2010 – the year of the brand app

By Wayde Bull, Planning Director at Principals.

For many marketers, memories of the past decade will be dominated by the global financial meltdown that marked the end of ‘the noughties’ in a savage fashion.  But the GFC clouds a more profound and lasting game-changer, in the form of mainstream digital media.

To date, digital marketing has largely meant engaging customers via websites on their desktop computers, complemented by rudimentary ‘on the move’ channels like mobile text messaging.

But we are now on the cusp of a new phase, in which seriously large numbers of Australians will be reachable via mobile, internet-enabled devices, offering rich content and user utility.  The web is being liberated from our desktops and is being placed, quite literally, into the palms of our hands.

The Australian Interactive Media Industry Association (AIMIA) estimate that one in four Australian mobile users now visit websites on their phone weekly.  One in three check emails.  Close to one in five access video, images or audio podcasts.

Of course, the Apple iPhone tribe are instrumental in driving these new higher-order behaviours.  While AIMIA estimate local iPhone penetration in the single digits, it’s the intensity of the phone’s usage amongst its fans that’s a bellwether for the future.  AdMob/ComScore found that 80% of US iPhone users access the web on their phones and nearly half access it more often via their iPhone than their PCs or laptops.  Like Blackberry before it, Apple is helping the mobile industry to shake off its status as a second best way to access the web.

While the battle royal for smartphone market share between Apple iPhone, Google Android, Nokia Ovi, Blackberry and Microsoft Mobile is only just getting started, one thing is for certain.  Elegantly simple, application-driven interfaces like the iPhone – and the iPad to come – will sit at the heart of these devices.

These gadgets, so rarely an arms-length away from their owners day and night, offer an enticing new opportunity for brand managers to get up close and personal with their most avid customers.  While most traditional brand messaging is fleeting in nature, a branded app, if valued by its ‘owner’, has the capacity to ‘stick’ with the customer, potentially for years.

While the discretionary content downloaded by mobile users in the past tended to focus on entertainment, games and ringtones, apps focus on serious user utility.  The first Australian marketers into the app pool are, not surprisingly, iconic service brands such as banks, airlines and telcos, who can deliver considerable value to their customers via real-time information, like account balances and service schedules.
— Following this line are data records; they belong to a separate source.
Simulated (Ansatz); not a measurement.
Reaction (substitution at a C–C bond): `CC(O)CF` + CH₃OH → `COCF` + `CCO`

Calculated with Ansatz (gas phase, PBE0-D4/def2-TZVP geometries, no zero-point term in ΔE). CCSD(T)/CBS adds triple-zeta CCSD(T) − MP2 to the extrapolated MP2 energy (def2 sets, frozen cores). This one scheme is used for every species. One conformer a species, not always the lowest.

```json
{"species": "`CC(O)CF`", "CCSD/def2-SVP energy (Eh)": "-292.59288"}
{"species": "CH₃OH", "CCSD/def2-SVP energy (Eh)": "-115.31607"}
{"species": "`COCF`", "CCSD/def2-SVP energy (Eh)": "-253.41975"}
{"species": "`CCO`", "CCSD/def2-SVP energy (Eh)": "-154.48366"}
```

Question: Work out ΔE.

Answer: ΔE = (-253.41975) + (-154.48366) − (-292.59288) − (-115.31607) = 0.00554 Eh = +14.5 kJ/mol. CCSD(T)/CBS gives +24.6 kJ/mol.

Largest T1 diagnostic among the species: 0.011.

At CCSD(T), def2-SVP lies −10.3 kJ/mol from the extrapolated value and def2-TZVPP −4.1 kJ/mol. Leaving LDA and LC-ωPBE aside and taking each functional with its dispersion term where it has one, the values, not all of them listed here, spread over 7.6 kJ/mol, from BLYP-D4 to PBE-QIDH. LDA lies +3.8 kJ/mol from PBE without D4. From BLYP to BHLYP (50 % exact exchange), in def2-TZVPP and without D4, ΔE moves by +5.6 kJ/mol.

The NSW motoring organisation, NRMA had developed a 21st Century service channel; an app that enables members to request roadside assistance from their iPhone; the phone’s GPS capabilities pinpointing the exact location of the breakdown in a highly reassuring fashion.

Old world media brands are experimenting widely with free content readers, paid iPhone editions (such as the UK Guardian and US GQ magazine) and special event apps (such as Vanity Fair at the Oscars), in an anxious search for incremental audiences and revenue streams.  While born-digital brands like Foxtel seek to stretch the brand experience through an app that enables subscribers to record programs on the run.

While the bulk of brand apps are free, a few brave businesses are piloting paid models.  Hurley have developed a service for avid surfers that aggregates surf reports nationally, including real-time ‘on the sand’ reports, webcam video and ‘closest to you’ beach conditions.

As more and more brands enter the apps space, higher levels of ingenuity will be required to stand out and to penetrate the ‘most popular apps’ listings, so critical to uptake.  Brand apps in future will need to harness the full cleverness of the phones; their cameras, GPS functionality, movement sensing and social networking capabilities – perhaps all at once – in order to really stand out.

While many brands will simply view apps as an equity building exercise, the truly innovative will find ways to drive incremental purchases.  Tesco have a playful app that allows the wine lover to photograph a favourite bottle.  A review of the wine is generally offered, along with the opportunity to purchase it.  Isn’t that a great example of a thoroughly modern category-killer?